Answers needed on racial bias data
If you see the flashing lights of a state trooper patrol car behind you and you’re black or Hispanic, you’re three times more likely to be asked by the trooper if she or he can search your car.
Those are the disturbing findings of an analysis of 2009 state police traffic stops by the American Civil Liberties Union of Illinois.
Blacks and Hispanics were three times more likely than whites to be asked to submit to a “consent search” in 2009, even though searches of white drivers more often uncovered drugs, alcohol or weapons.
That’s actually an improvement. In 2006, The Associated Press recently reported, Hispanics were nearly four times more likely to be asked to consent to a search.

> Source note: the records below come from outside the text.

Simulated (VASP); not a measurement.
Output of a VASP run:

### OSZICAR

The ACLU filed a complaint last week based on the results of its findings, but Tuesday, the state police denied any racial bias in deciding whom to ask permission to conduct searches.
“In 2009, ISP requested consent from 2 out of every 1,000 motorists stopped. This statistic demonstrates that troopers ... are not abusing the use of consent searches,” department spokesman Scott Compton said in a statement to the AP. He said state police are less likely than other police to seek permission to search minority drivers.
It may very well be true that state police are not abusing consent searches generally, but the racial disparity is alarming after years of claims of racial bias by law enforcement in the suburbs, around the state and nation.
It’s a cause for concern, to say the least, that Compton would defend his agency by saying it’s doing better than others. That’s not the point.
We don’t think the evidence of a problem is strong enough yet to demand that state police be barred from asking drivers to search their vehicles. (Drivers don’t have to agree, but they do about 90 percent of the time.)
The searches did lead to state police seizing 2,069 firearms and more than 14,000 pounds of illegal drugs and making thousands of arrests for serious crimes in 2009.
Why is this still happening, especially when searches of white drivers’ vehicles turn up more contraband? The ACLU analysis showed only 177 of the consent searches turned up illegal items, but more than half of the contraband came from white drivers.
Why are racial minorities asked for a search three times more than whites?
That is the key question that deserves probing and honest answers from the Illinois State Police.
The ACLU wants the U.S. Justice Department to investigate and possibly bar the searches.
Gov. Pat Quinn asked his state police director to review the ACLU’s analysis. We urge the state police to do so with less defensiveness and more of an open mind than they have shown so far. If that doesn’t happen, the U.S. Justice Department may need to demand some answers.